Manuel Mendive Hoyo. El hijo de Oggún (The son of Ogun), 2002. Metal, wood, and acrylic. 72 x 39 1/2 x 19 inches. Collection Pérez Art Museum Miami, promised gift of Jorge M. and Darlene Pérez. ©Manuel Mendive Hoyo. 

Manuel Mendive Hoyo’s colorful paintings, drawings, performances, and sculptures are heavily influenced by Yoruba and Santería practices and Afro-Caribbean culture. In Santería, orishas are figures akin to Catholic saints; they are forces that manifest themselves in society and nature. Santería myths explain these characters by linking them to certain natural materials that represent the orishas in religious ceremonies and everyday life. Manuel Mendive Hoyo’s works aim to poetically connect the viewer to these deities, drawing on the symbolism of Santería through the materials used.

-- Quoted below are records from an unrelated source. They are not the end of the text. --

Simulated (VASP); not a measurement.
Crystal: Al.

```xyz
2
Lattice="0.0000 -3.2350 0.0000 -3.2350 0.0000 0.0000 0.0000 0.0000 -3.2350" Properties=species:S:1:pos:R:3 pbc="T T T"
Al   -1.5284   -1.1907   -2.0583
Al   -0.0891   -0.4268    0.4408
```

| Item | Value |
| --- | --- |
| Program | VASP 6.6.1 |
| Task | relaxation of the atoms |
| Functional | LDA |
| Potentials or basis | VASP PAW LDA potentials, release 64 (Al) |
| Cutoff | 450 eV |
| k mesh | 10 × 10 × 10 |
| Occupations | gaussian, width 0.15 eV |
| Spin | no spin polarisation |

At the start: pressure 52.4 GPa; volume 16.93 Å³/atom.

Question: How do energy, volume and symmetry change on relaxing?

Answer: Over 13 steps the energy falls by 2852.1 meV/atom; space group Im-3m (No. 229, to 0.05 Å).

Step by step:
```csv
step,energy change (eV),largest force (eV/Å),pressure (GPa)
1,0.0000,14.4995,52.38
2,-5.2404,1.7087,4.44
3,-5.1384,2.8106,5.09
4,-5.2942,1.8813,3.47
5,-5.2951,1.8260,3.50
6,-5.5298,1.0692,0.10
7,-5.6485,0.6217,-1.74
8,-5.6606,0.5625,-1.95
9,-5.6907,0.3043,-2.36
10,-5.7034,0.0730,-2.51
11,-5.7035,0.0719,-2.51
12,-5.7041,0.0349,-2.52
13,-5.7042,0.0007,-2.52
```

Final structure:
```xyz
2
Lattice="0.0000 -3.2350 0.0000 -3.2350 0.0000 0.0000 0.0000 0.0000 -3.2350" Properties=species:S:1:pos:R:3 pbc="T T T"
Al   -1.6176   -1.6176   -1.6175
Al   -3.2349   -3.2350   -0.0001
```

El hijo de Oggún (The son of Ogun) depicts the son of the spirit Ogun, a warrior and powerful spirit of metalwork and rum making. His followers believe that Ogun simply disappeared into the earth’s surface and never experienced death. The artist’s use of wood and metal here refers to the materials that many of Ogun’s followers carry with them to garner his protection. Though human-like, the sculptural figure isn’t a human body, but instead a mythical, four-legged creature, recalling Ogun’s association with dogs. The sculpture also functions as a painting; Manuel Mendive Hoyo has included vignettes depicting a figure armed with tools and objects on the work’s surface.